Creamy egg, homemade barbecue pork and noodles are topped off with a salty, gingery spring onion topping. This epic green sauce is the definition of addictive and can be used with almost anything: fried rice, noodles, roasted chicken. It will keep in the fridge for a week.
Chinese BBQ Pork & Egg Noodles
250g (9 oz) dried udon noodles
2 tbsp vegetable oil
1 tbsp finely chopped ginger
4 garlic cloves, finely chopped
100g (3.5 oz) spinach, sliced
200g (7 oz) Homemade Chinese BBQ ‘Char Siu’ Pork (or use store-bought), cut into bite-sized pieces
2 tbsp light soy sauce
1 tbsp oyster sauce
4 fried eggs (optional)
chilli flakes to serve (optional)
Spring onion & ginger sauce:
1 tbsp finely chopped ginger
1 tsp sea salt
1 cup finely sliced spring onion (scallions)
¼ cup vegetable oil
2 tsp sesame oil
- To make the spring onion & ginger sauce, place ginger, salt and spring onion into a mortar and give it a light pounding with your pestle to create a rough paste. Heat vegetable oil and sesame oil until hot (it’s hot when a wooden spoon will cause bubbles when dipped into the oil) then carefully pour over the spring onion mixture. Stir to combine and set aside until ready to serve.
- Cook the noodles in boiling water until just tender. Drain and set aside.

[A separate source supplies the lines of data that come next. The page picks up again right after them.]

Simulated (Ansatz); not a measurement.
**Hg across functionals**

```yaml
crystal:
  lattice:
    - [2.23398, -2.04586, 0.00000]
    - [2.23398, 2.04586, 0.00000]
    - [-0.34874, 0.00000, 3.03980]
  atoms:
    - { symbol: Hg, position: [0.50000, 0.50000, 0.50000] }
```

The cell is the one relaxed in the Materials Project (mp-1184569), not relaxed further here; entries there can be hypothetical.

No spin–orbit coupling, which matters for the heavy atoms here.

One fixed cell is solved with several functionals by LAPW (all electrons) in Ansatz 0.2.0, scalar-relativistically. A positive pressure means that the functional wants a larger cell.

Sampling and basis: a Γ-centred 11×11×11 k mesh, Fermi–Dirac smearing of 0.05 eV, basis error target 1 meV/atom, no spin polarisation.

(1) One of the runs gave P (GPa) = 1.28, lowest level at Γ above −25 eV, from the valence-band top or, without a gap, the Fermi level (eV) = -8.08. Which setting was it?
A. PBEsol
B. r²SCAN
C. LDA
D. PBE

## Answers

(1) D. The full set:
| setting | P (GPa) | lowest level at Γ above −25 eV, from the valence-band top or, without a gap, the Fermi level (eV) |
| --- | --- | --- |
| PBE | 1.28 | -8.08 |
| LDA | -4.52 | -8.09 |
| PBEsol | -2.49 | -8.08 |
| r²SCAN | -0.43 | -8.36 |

- Heat the vegetable oil in a wok or frying pan over medium-high heat. Add the ginger and garlic and stir-fry for 30 seconds. Add the spinach and stir-fry until just wilted. Add the pork and stir-fry for another 30 seconds. Add the cooked noodles, soy sauce and oyster sauce and stir-fry until well combined. Add 2 heaped tablespoons of the spring onion & ginger sauce and toss until well combined.
- Remove from heat and divide noodles among serving bowls. Top with a fried egg and chilli flakes, if using. And add another dollop of spring onion & ginger sauce.